In this area of the Northwest where rain is plentiful during winter months, but seldom falls between June and October, or later, one of the first joint projects was to drill a well. We needed to know there would be an adequate water supply for multiple households.
We were fortunate in getting a well which has the capacity to run three rain bird sprinklers twenty-four hours a day seven days a week. As time passed each of the other young families moved on to careers in other communities, leaving us single ownership to acreage and access to great potential for irrigation, at least in this hill country where field crops are not generally a possibility.
The well has never been hooked up to the house. It has watered livestock and provided a green line for fire protection around all the farm buildings through the dry summers.

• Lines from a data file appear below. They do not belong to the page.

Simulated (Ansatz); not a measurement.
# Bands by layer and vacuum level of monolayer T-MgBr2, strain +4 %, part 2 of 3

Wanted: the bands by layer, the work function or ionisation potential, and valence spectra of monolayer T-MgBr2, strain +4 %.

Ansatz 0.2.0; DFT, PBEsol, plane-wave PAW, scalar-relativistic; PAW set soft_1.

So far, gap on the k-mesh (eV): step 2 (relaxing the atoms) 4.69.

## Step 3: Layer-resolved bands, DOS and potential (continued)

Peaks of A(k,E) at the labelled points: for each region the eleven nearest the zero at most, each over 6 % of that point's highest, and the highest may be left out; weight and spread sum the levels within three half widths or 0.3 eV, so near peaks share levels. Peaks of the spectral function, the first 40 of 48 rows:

This has involved many hours of dragging fifty foot hoses and multiples here and there from two or three faucets which give access to lawn, garden, pasture and orchard.
We sold our place a couple of years ago to a young neighbor with an arrangement for us to stay on as renters where we have lived for about half a century. He now tends to watering the pasture and providing a supply of drinking water for his cows.
Our daughter and her husband have a home nearly half a mile from our buildings - on down a gravel road past the fields and into what was the "back pasture." They have developed a lovely garden which was featured one season on a garden tour. Their household water supply is too limited to support the garden, and for these many years they have hauled water, four or five hundred gallons at a time, depending on the size of the tank on board, from the irrigation well on this place. This activity has been almost a daily ongoing summer chore.
We are so set in our ways as octogenarians it would be unthinkable not to grow a garden. Today I brought in for dinner the first green beans of the season, plus a zucchini. There is chard, lettuce, cabbage, tender raw turnips, sugar pod peas, spinach, onions, beets and greens. Also carrots and melons growing, plus sweet corn and winter squash. In a couple of days we will have yellow crook neck squash and cucumbers. Tomatoes ripen late here where the temperature goes down to fifty degrees many nights, but they look promising.
My husband is out morning and evening resetting the hoses for precious water in our garden, yard and orchard. While I was hoeing this morning I noticed the "water wagon" loading at the well.. We have never installed a pressure tank, so when the pump is turned on, water must run somewhere or damage the pump. There are switches at the wellhead to direct the flow. Whoever uses the well must be mindful of the need to keep the flow going somewhere when the pump is running.
This includes awareness of other's use at any given time. It doesn't run our way when it is filling that water tank, so we need to adjust our settings to allow time out for the neighbor's use. Arrangements between the three parties have always been amicable, a testimony to the goodwill possible among community-minded neighbors.
My heart is full of gratitude for this happy situation when there is so much grief in the wider world. We are particularly fortunate in this situation considering the constant media reports of continuing and growing water shortages all over the world.
Copyright 2003 by Lois Barton
Writer and historian Lois Barton is an 85 year old mother of eight children. She has lived on the same rural acreage just south of Eugene, Oregon for more than 50 years. All their children learned to milk, to keep the woodboxes filled, to do their share of household and garden chores. Her first book, Spencer Butte Pioneers, was published in 1982 when her youngest started to school. Since then she wrote five other books: Daughter of the Soil, now out of print; One Woman's West; A Quaker Promise Kept; and Through My Window, autobiographical sketches, sequel to Daughter Of the Soil.
Through the years Lois has been a 4H leader, president of the neighborhood association, a precinct committee woman, election board clerk, editor of the Lane County Historian, and a life long Quaker. She spent a month in Southeast Asia in 1974 as a member of a church peace mission, after working for ten years as director of the Eugene Chapter of the World Without War Council.
Visit the Sunnyside of Spencer Butte Section in our new format for more of Lois' stories. See more of Lois Barton's articles in West By Northwest.org online magazine's archives:
Visit the Heron Rookery
Sauerkraut and All That
Charlotte's Overdose - Just who is Charlotte and what did she take?
The Midwife - The midnight call awoke an unusual midwife.
The Mystery of Fox Hollow - Fact and fiction meet in this story of the origins of Faith Rock.
Trees, Tame Trees and Squirrel.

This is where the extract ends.